[llvm] 9895c70 - [InlineCost] Implement cost-benefit-based inliner

Fri Dec 18 00:38:01 PST 2020

Author: Kazu Hirata
Date: 2020-12-18T00:37:24-08:00
New Revision: 9895c7012d61525ed541ef74d9eb43300bac9b0c

URL: https://github.com/llvm/llvm-project/commit/9895c7012d61525ed541ef74d9eb43300bac9b0c
DIFF: https://github.com/llvm/llvm-project/commit/9895c7012d61525ed541ef74d9eb43300bac9b0c.diff

LOG: [InlineCost] Implement cost-benefit-based inliner

This patch adds an alternative cost metric for the inliner to take
into account both the cost (i.e. size) and cycle count savings into
account.

Without this patch, we decide to inline a given call site if the size
of inlining the call site is below the threshold that is computed
according to the hotness of the call site.

This patch adds a new cost metric, turned off by default, to take over
the handling of hot call sites.  Specifically, with the new cost
metric, we decide to inline a given call site if the ratio of cycle
savings to size exceeds a threshold.  The cycle savings are computed
from call site costs, parameter propagation, folded conditional
branches, etc, all weighted by their respective profile counts.  The
size is primarily the callee size, but we subtract call site costs and
the size of basic blocks that are never executed.

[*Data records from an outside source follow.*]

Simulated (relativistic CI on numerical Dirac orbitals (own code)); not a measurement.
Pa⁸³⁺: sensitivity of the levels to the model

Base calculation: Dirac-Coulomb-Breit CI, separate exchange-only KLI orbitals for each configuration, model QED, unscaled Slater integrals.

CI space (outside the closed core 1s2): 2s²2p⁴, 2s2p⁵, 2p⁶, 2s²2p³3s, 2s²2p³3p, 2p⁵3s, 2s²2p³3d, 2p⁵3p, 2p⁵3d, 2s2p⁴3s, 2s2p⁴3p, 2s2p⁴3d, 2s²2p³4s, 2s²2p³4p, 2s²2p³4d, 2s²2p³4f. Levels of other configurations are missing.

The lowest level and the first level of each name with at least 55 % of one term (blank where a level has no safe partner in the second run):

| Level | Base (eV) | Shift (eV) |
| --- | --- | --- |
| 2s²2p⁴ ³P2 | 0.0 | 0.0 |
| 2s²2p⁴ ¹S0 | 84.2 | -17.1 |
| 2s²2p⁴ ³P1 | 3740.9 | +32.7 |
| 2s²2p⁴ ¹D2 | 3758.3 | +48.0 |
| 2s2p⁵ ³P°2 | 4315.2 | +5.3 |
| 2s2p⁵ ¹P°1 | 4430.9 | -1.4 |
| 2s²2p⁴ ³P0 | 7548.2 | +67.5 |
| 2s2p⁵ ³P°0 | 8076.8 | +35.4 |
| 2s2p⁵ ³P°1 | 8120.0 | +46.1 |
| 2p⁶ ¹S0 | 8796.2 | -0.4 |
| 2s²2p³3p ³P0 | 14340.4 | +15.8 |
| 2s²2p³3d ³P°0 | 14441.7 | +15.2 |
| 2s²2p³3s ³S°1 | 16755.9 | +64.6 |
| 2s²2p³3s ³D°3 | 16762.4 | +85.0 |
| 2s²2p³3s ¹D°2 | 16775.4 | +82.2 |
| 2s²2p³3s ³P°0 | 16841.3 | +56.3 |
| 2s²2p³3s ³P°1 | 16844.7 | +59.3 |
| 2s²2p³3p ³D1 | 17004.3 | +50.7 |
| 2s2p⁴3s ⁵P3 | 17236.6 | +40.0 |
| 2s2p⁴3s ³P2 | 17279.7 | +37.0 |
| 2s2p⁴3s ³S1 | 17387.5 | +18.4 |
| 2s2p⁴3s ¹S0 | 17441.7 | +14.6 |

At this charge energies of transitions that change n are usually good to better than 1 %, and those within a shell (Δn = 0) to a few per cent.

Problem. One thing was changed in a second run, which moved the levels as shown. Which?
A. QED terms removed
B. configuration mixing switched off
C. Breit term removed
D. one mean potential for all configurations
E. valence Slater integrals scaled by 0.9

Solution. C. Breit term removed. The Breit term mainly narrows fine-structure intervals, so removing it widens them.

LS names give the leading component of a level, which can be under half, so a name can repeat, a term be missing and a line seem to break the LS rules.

The new cost metric implicitly takes advantage of the machine function
splitter recently introduced by Snehasish Kumar, which dramatically
reduces the cost of duplicating (e.g. inlining) cold basic blocks by
placing cold basic blocks of hot functions in the .text.split
section.

We evaluated the new cost metric on clang bootstrap and SPECInt 2017.

For clang bootstrap, we observe 0.69% runtime improvement.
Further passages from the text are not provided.